Tuesday, September 30, 2008

Texas Caviar

We've made this a family tradition for the holidays.
The practice of eating black-eyed peas for luck is generally believed to date back to the Civil War. At first planted as food for livestock, and later a food staple for slaves in the South, the fields of black-eyed peas were ignored as Sherman's troops destroyed or stole other crops, thereby giving the humble, but nourishing, black-eyed pea an important role as a major food source for surviving Confederates.Common accompaniments include cornbread (representing gold) and cooked greens (representing paper money).

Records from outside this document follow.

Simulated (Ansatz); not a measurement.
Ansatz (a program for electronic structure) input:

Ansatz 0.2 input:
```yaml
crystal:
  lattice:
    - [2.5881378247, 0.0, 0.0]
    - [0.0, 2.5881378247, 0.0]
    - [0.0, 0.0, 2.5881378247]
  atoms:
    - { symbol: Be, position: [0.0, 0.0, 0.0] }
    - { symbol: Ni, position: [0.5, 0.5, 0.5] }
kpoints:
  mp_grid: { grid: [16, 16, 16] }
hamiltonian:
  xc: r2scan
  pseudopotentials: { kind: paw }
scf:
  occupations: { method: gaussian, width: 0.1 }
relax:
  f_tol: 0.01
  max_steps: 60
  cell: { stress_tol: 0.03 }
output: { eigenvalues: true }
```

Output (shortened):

4 cups of cooked black-eyed peas (or 2 16-oz cans), drained and rinsed of all juice
1 bunch scallions, thinly sliced, green part only
1 tablespoon fresh oregano
1 tablespoon Tabasco sauce
1 tablespoon Worcestershire sauce
1 teaspoon black pepper
1/2 bunch cilantro, chopped
3 canned or fresh jalapeƱo chilies, chopped
1 can Rotel tomatoes or 1 ripe, chopped tomato
3/4 cup olive oil
Juice from one lime
1 yellow bell pepper, finely chopped
3 cloves fresh garlic, pressed or minced

Combine ingredients in a large bowl and serve with your favorite chips, pita bread, or serve as a side dish.